Tuesday, March 1, 2016

YET ANOTHER IMPRACTICAL BUT EDUCATIONAL PROJECT: JAZZ BY SUN RA


I've started another non-practical project, listening to all the Sun Ra albums on Spotify in order, starting with the first available there, Jazz By Sun Ra (1956).  Saturday was such a beautiful day and it was a treat to run errands and blast this slightly off, early album on the cassette converter of the old Suburu.  Midtown KC seems like one of the best places in the world to explore old jazz music while driving.  

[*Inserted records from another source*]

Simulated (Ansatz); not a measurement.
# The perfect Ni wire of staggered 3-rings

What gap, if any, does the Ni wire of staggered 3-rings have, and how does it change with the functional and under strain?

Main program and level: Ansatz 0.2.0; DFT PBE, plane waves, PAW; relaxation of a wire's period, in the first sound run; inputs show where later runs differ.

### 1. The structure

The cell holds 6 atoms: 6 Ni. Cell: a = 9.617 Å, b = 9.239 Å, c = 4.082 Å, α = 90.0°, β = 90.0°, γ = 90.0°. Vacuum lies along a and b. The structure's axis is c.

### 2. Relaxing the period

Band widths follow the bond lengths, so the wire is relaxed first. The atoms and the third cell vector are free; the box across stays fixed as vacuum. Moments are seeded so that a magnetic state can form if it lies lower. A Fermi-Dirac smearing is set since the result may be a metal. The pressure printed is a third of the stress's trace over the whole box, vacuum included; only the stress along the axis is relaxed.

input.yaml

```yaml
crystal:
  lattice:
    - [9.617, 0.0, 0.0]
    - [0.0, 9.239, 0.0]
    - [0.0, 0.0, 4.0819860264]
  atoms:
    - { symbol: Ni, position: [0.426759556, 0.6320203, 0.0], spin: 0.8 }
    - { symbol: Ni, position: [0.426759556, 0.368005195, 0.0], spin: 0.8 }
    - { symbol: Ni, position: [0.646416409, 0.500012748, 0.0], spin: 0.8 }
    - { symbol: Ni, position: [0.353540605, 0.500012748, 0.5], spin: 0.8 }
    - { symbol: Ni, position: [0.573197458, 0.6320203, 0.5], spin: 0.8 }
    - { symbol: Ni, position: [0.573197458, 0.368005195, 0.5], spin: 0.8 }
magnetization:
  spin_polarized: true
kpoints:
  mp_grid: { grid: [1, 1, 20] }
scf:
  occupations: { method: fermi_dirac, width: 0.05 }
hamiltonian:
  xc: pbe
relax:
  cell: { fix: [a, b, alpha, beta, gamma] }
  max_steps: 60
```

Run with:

I'm only piecing together my jazz musicology.  I guess this has elements of swing and bop and maybe hard-bop or post-bop to it.  It sounds both old-fashioned in a bait-and-switch, tongue-in-cheek way, and just slightly twisted, like the acid is kicking in at a strange after-hours steakhouse.  A bass clarinet bleats where it should not; a bass pattern is repeated in a slightly neanderthal way like The Troggs might do; the song titles are goofy: Brainville, Call For All Demons, Fall Off The Log.  The voicings are weird.  African percussion rattles almost subliminally.  

There's a regularity to the patterns that has rock and roll appeal rather than that drive for speed and complexity that makes some jazz hard to grasp. (Metal shredders, bluegrass shredders, jazz shredders, they're all the same high-flying mathematical animal to me.)
  
There's nothing going here on suggesting Sun Ra hopes that jazz will replace classical music as high art that people will sit still and sober for in large auditoriums and cathedral-like halls.  Nor is it cool club music for late nights in hipsterville.  Some of the sounds here are the equivalent of the unique and wonderful non-actors Fellini cast in his films because they had strange, non-proportionate faces and physiques.